I'm happy to hear of your progress. Realize that when you use test resistors, it's not the same as using a LD. When you use a test resistor the voltage developed across the test resistor is the current through the test resistor times the value of the test resistor. However, the voltage across the LD will never exceed approx 2V. The highest voltage the circuit can deliver across the load is, at best 8.6 - 2.5= 6.1 volts. The actual voltage the circuit can deliver to the load will be less than 6.1V due to minimum resistance of the FET, the threshold voltage of the FET, other FET characteristics, and the minimum voltage the op amp can provide. So, if you set the current to 250 mA and your test resistor is 25 ohms, the voltage drop required across the test resistor is .25 * 25 = 6.25V, which is a voltage greater than the circuit can deliver to the load, and so, the current will fall below the value you set it at -- as you indeed discovered. Try using three ordinary silicon diodes in series instead of test resistors to simulate the LD, and then adjust your current to test the current through the load. Use the IRF9520 and mount it to a heat sink to keep it cool. You should not need a large heat sink, as the power it has to dissipate is about 1 watt.
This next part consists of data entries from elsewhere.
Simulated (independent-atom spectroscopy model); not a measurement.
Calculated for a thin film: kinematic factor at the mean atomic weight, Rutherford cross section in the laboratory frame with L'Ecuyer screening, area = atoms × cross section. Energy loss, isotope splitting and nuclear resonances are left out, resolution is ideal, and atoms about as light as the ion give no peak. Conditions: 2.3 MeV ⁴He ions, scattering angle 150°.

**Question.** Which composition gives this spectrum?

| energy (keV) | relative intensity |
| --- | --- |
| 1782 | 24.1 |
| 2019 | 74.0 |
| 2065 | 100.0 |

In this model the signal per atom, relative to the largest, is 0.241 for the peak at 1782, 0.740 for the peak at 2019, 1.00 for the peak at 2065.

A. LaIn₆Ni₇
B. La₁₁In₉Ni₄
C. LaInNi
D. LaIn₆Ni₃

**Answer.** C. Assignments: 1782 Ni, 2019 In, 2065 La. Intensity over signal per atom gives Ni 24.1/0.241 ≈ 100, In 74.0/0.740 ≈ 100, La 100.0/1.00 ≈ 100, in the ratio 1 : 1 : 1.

I wouldn't use C4 where you added it. It will result in a large spike of current through the LD because the reference voltage at the + input of U1 will take a long time time to reach steady state level. I realize that you have a comparator there, presumably to prevent turn on for a while, but why put a current spike in there only to use a comparator to quench it? I'd use the configuration in the original schematic. The use of Q2 to disable the Op amp in your schematic doesn't look right at all, also.
The issue that the designer of the original schematic was most trying to address was the turn-on, transient spikes on the LD, not overcurrent protection.